Coastal areas were expected to receive more than one foot (30 centimeters) of snow by the end of the day, and as much as three feet in parts of Massachusetts, where more than 119,000 homes were reported without power.
Cold weather alerts were raised as far south as Florida, where the NWS warned of “scattered to isolated falling iguanas from trees” as plunging temperatures temporarily paralyzed the large lizards, which can weigh up to 20 pounds (nine kilograms).
Residents in towns and cities across the eastern seaboard were urged to avoid all unnecessary travel in the whiteout conditions. In Long Island, officials said a woman had been found dead in her car by a snowplow operator.
Ten inches (25 centimeters) of snow had already accumulated on the island north of Manhattan, and regional train lines were partially shut down.
Salt machines and snowplows crawled along the streets of New York City, where city residents awoke Saturday to more than four inches of snow.
Mayor Eric Adams posted videos of himself visiting different boroughs throughout the day, urging his fellow New Yorkers to stay at home. In an interview with local radio station WINS, he insisted the city was handling the storm “like a well-oiled machine,” adding, “No street has not been touched.”
In Times Square, the famous neon billboards formed glowing halos in the snowy air. But the frigid temperatures didn’t stop Robert Burck, a Times Square fixture known as the “Naked Cowboy.”
Wearing only his underwear, a cowboy hat and cowboy boots, he strolled through the nearly empty tourist hotspot, strumming his guitar.

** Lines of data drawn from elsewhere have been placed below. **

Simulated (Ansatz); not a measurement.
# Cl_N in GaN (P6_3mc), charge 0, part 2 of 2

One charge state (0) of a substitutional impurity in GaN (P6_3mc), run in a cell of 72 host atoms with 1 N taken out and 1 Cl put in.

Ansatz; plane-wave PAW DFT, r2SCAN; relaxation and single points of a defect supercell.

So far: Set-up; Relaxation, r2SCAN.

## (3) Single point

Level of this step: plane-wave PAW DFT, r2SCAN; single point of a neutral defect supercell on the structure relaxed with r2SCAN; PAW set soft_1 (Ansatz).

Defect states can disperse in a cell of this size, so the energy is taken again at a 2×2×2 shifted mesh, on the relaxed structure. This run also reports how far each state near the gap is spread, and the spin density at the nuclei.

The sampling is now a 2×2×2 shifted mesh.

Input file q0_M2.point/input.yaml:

“It’s fantastic,” one undaunted tourist, Gonzalo Vazquez of Spain, told AFP in Times Square. “It’s like skiing, surrounded by lights and awesome LED screens.”
In the trendy Cobble Hill neighborhood in Brooklyn, the sidewalks were almost deserted and many businesses were closed. But the few who did brave the elements smiled as they wished each other, “Happy snow day!”
A state of emergency has been declared for New York and the neighboring state of New Jersey.
New York Governor Kathy Hochul asked state residents to stay home if possible. “The most dangerous phase of the storm is now,” she said in a midday statement, “so please continue to avoid any unnecessary travel.”
For people who had to travel, she urged them to fill their car gas tanks and keep supplies such as ice scrapers, blankets and water in their vehicles.
Getting ‘quite ugly’
In Boston, Mayor Michelle Wu declared a snow emergency. “It is going to get quite ugly out there,” she said in an early morning television interview from City Hall.
“This is going to be a historic storm.”
Massachusetts residents had rushed Friday to buy groceries, as well as snow- and ice-melting pellets to help keep their sidewalks and driveways clear.
By early Saturday morning, Boston Public Works said 500 snowplows were already hard at work on the city streets.
Plow driver Mark Burns, working in Boston’s South Shore area, said he was seeing up to three inches fall in an hour. “It’s getting heavy,” he said. “It was supposed to be light and fluffy, but it’s a little wet now.”
The NWS said wind gusts would reach up to 60 miles (96 kilometers) per hour. It forecast extremely cold temperatures with dangerous wind chills Saturday night into Sunday morning.
The snowfall rate would range from two to four inches per hour, it said, and strong winds would cause “scattered power outages.”
“Expect whiteout conditions and nearly impossible travel at times,” the service said.
More than 3,500 flights were canceled for Saturday traveling within, into, or out of the United States, according to flight tracker FlightAware, and just over 1,000 flights have already been canceled for Sunday.
Cancelations on Friday totaled more than 1,450.
The blizzard comes on the heels of a similar winter storm that blanketed a swath of eastern North America — from Georgia to Canada — just two weeks ago, cutting power to thousands of homes and also disrupting thousands of flights.